Full disclosure: photographer Laura Dodsworth on what she learned from documenting naked people



Artist/activist Laura Dodsworth confronts inhibitions: for her Bare Reality book series she photographed 300 people’s breasts, penises and vulvas and recorded their relationship to their body in words. No wonder she’s been called a “slayer of taboos”. Her first book – 100 Women, Their Breasts, Their Stories – was published in 2015. Manhood came next. This year the Channel 4 documentary 100 Vaginas showed Dodsworth photographing vulvas for the final volume, Womanhood.


At a Candid Collective event in July, Dodsworth gave a funny, warm, searingly honest talk and described how, despite friends’ misgivings, she included a shot of her own breasts in the first Bare Reality book and did herself proud.


Here is Outspoken’s rendition of Laura Dodsworth’s fascinating take on porn, Photoshopping and pleasure…



My father had a pink satin cushion with a photo of Page 3 model Sam Fox on it, and when I was 10 I’d lie against in it the back seat of the car. It’s hard to believe now, but the Sun did a countdown in the newspaper until the day Sam Fox turned 16 and they could publish a topless picture of her.


That satin cushion made me feel intimidated about growing up to be a woman. It planted in me the idea that women should be pretty and decorative, that men are supposed to look at us in an appreciative way. For me it didn’t measure up – there was a gap between reality and how women were supposed to be. That gap has got bigger since then. With Photoshopping, fantasy is passed off as reality. It’s a lie. As Cindy Crawford once said: “I wish I looked like Cindy Crawford.”


We’re not the most open, nude country. There’s a lot of self-censorship. In photographing and interviewing 300 women and men about taboo parts of their bodies, I learned about the shame people have. But it helps to confront our stories – and artwork like mine can be reassuring.


Many men feel inadequate. Photographing the men opened up a soft, vulnerable conversation with them. I love the way one guy said: “Let’s put sex back on a fucking pedestal.” To that I add: let’s put real bodies and real desires on a pedestal. Real beauty lies in reality.


In a gross parody of gender equality, advertising gives men false ideals – they need to be rich, successful, hench, hung, man enough. Touchingly, one man said to me: “You have to look for the hero within.”



Meanwhile many women feel they are too much. The aspiration and ambition for women is to be attractive, and that brings anxiety, shame and discomfort. Look at Barbies. Look at vulvas in porn – the pink perfect heart, the “porn pussy”. But it’s two dimensional. It’s a tragedy.

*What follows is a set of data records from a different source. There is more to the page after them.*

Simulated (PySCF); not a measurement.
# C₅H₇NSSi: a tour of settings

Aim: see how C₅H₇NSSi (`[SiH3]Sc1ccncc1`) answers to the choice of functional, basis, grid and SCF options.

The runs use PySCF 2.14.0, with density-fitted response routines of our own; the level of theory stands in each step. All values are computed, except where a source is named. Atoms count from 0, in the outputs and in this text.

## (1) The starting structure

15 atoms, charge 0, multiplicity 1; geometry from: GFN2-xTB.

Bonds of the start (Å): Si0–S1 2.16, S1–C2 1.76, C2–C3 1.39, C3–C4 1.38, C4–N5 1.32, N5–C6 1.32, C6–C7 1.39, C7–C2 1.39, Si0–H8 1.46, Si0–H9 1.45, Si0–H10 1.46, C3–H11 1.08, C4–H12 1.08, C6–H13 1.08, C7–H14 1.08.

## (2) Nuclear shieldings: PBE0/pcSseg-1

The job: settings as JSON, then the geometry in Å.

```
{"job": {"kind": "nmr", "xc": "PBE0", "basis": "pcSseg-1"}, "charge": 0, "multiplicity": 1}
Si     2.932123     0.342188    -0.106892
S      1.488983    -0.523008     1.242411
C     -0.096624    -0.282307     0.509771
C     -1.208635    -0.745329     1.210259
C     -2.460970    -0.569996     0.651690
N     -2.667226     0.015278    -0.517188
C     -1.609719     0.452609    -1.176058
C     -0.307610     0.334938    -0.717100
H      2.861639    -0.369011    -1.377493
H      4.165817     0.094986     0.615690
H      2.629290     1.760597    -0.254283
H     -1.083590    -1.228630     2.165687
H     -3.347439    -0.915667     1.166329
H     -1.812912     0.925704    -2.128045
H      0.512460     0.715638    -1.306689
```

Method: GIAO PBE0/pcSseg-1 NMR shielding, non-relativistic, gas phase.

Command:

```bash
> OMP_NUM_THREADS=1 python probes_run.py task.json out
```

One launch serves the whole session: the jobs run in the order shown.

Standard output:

Women’s breasts have been stolen from us, packaged and sold back as unattainable fantasy baubles. Thanks, patriarchy. It took me a long time to realise: my breasts aren’t just for men during sex. And to realise that pleasure is about where we are in our head and our body.

There aren’t enough stories of female masturbation. Teen magazines should say: “Have an orgasm before you have sex. In porn you’ll see women faking orgasms – but never fake it. Porn is shaping your sexual responses. Learn about the orgasm gap.” I learned about different orgasms and thought: what have I been doing with my time on earth?!


Photographing vulvas was not like photographing breasts or penises – it was more like looking into the heart or guts of a person; it was interiorised.


Often women talked about not wanting want anyone to look at them, being worried about oral sex because of how they might taste or smell; they felt their vulvas were ugly, abnormal. They’re conditioned by the feminine-hygiene supermarket aisle – I call it the walk of shame. Those products are designed to make you feel bad about yourself so you buy things.


I’m a card-carrying feminist, so I was shocked to hear women’s stories about child grooming and rape. Women experience more sexual trauma and shame than men, and religions make women’s bodies dirty. Shame is used to hold women down and to suppress their anger, because controlling sexuality makes women pliable.



While making the Bare Reality books I found that the intimacy people felt was with themselves, not just with me. There is no better way to bond than through an intimate story. In recording their images and stories I felt connection, tenderness, spark.


I also revealed myself to myself. It’s about the alignment of creative and sexual selves. I’ve come to feel more comfortable as a woman and create more erogenous, sexual feelings. Needing to find my sexiness with other people, I tried some raw, juicy encounters. I love sex, and sexiness, and quite a bit of sexualisation.

Doing the breast book made me feel comfortable in my own skin. Then doing the vulva book transformed me – it made me feel angry, sexy, powerful.


I had always been a “good girl”. I’d switched off my anger and the nerve endings in my vagina. But now I want to keep that anger. I like it. I have more assertive boundaries – assertive in a quiet, deep way. A warrior-like strength.


One of my early projects was about identity – I took pictures of women wearing their wedding dresses in their own homes – and it was then that I realised I wanted stories.


Now I want to help change the conversation around female pleasure.